The administration has been signaling its displeasure with the roadless rule for several years, and late last year proposed the policy that was formally announced Thursday.

States will have 18 months to petition the federal government to open the lands to roads and development or to keep them protected. The final decision will be up to the secretary of Agriculture.

The road ban, considered the most sweeping conservation move of the Clinton administration, set off a round of lawsuits still playing out in courts. Some Western governors and the timber industry condemned the prohibition, saying it had carved a huge wilderness area out of public lands that should be open to a variety of uses.

In announcing the new rule, which will take effect in a few days, administration officials said they hoped it would resolve conflicts by giving states a voice.

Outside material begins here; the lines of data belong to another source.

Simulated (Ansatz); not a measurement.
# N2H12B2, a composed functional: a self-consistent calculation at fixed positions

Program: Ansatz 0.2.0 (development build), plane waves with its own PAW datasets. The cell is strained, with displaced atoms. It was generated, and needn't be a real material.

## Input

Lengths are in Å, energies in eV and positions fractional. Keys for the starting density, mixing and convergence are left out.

"The way [the Clinton rule] was done developed a substantial amount of ill will," said Agriculture Undersecretary Mark E. Rey, who oversees the U.S. Forest Service.

He predicted that in many states the rule would result in only minor changes to roadless protections, and said the Forest Service was not hatching grand road-building schemes.

"We don't have a large backlog of plans to construct new roads," Rey said. "There isn't a large number of forest engineers sitting at their desks today wearing out No. 2 pencils" planning them.

Rey said the Clinton prohibitions included more than 2 million acres where roads had been built and precluded fire prevention work near rural towns.

Environmentalists scoffed at that argument, saying most of the land near development -- where fire prevention measures were most needed -- was not federally owned.